# Centroid of a Tetrahedron

## Centroid of a Tetrahedron

Tetrahedron: Let ABC be a triangle and D is a point in the space which is not in the plane of the triangle ABC. Then ABCD is called a tetrahedron.

Note:

• The tetrahedron ABCD has four faces, namely ∆ABC, ∆ACD, ∆ABD, ∆BCD. It has four vertices, namely A, B, C, D and it has six edges, namely AB, AC, AD, BC, BD, CD.
• The Centroid G of the tetrahedron ABCD divides the line joining any vertex to the Centroid of its opposite face in the ratio 3:1

Centroid of a Tetrahedron: The centroid of the tetrahedron formed by the points A(x₁, y₁, z₁), B(x₂, y₂, z₂), C(x₃, y₃, z₃), D(x₄, y₄, z₄) is $$\left( \frac{{{x}_{1}}+{{x}_{2}}+{{x}_{3}}+{{x}_{4}}}{4},\frac{{{y}_{1}}+{{y}_{2}}+{{y}_{3}}+{{y}_{4}}}{4},\frac{{{z}_{1}}+{{z}_{2}}+{{z}_{3}}+{{z}_{4}}}{4} \right)$$.

Proof: The centroid of ∆BCD is $${{G}_{1}}=\left( \frac{{{x}_{2}}+{{x}_{3}}+{{x}_{4}}}{3},\frac{{{y}_{2}}+{{y}_{3}}+{{y}_{4}}}{3},\frac{{{z}_{2}}+{{z}_{3}}+{{z}_{4}}}{3} \right)$$.

Since the centroid of tetrahedron ABCD divides AG₁ in the ratio 3:1, it follows that

$$G=\left( \frac{3\left( \frac{{{x}_{2}}+{{x}_{3}}+{{x}_{4}}}{3} \right)+1({{x}_{1}})}{4},\frac{3\left( \frac{{{y}_{2}}+{{y}_{3}}+{{y}_{4}}}{3} \right)+1({{y}_{1}})}{4},\frac{3\left( \frac{{{z}_{2}}+{{z}_{3}}+{{z}_{4}}}{3} \right)+1({{z}_{1}})}{4} \right)$$.
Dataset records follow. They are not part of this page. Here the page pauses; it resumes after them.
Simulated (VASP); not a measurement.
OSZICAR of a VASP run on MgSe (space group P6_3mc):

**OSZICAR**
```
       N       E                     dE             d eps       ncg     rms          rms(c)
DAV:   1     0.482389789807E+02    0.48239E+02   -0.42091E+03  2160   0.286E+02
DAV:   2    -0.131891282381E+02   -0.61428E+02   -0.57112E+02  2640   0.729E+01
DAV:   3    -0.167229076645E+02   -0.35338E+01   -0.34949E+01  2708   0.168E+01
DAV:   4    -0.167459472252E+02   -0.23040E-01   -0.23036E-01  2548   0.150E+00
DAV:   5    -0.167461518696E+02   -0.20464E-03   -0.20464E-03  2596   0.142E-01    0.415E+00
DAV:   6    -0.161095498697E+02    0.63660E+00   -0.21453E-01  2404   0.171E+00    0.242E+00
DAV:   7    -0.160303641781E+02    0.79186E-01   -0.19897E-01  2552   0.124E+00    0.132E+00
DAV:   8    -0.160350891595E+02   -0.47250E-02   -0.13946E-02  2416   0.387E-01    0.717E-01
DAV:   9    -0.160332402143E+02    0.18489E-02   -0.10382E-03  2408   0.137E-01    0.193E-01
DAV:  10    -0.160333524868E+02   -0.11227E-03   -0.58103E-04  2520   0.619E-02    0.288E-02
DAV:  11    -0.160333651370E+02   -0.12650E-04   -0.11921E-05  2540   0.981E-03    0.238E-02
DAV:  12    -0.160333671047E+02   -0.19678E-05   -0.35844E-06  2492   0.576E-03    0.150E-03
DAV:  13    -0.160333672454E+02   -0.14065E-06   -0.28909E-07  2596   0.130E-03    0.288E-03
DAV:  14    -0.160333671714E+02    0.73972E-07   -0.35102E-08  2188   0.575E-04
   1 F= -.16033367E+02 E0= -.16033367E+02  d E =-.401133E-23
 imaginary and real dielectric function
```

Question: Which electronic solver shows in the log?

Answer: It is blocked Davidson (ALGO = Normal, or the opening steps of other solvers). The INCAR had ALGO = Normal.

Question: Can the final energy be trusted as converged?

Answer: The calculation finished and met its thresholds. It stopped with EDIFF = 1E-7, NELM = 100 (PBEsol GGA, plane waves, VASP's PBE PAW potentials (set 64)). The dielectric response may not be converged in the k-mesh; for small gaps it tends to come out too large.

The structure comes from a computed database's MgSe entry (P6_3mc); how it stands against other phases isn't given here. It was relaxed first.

$$=\left( \frac{{{x}_{1}}+{{x}_{2}}+{{x}_{3}}+{{x}_{4}}}{4},\frac{{{y}_{1}}+{{y}_{2}}+{{y}_{3}}+{{y}_{4}}}{4},\frac{{{z}_{1}}+{{z}_{2}}+{{z}_{3}}+{{z}_{4}}}{4} \right)$$.

Example: Find the centroid of the tetrahedron formed by the point (2, 3, 4), (-3, -2, 1), (-1, -4, 1) and (3, 5, 1).

Solution: Given that (2, 3, 4), (-3, -2, 1), (-1, -4, 1) and (3, 5, 1).

The centroid of the tetrahedron formed by the points A(x₁, y₁, z₁), B(x₂, y₂, z₂), C(x₃, y₃, z₃), D(x₄, y₄, z₄) is $$\left( \frac{{{x}_{1}}+{{x}_{2}}+{{x}_{3}}+{{x}_{4}}}{4},\frac{{{y}_{1}}+{{y}_{2}}+{{y}_{3}}+{{y}_{4}}}{4},\frac{{{z}_{1}}+{{z}_{2}}+{{z}_{3}}+{{z}_{4}}}{4} \right)$$.

$$G=\left( \frac{2-3-1+3}{4},\frac{3-2-4+5}{4},\frac{4+1+1+1}{4} \right)$$.

$$=\left( \frac{1}{4},\frac{1}{2},\frac{7}{4} \right)$$.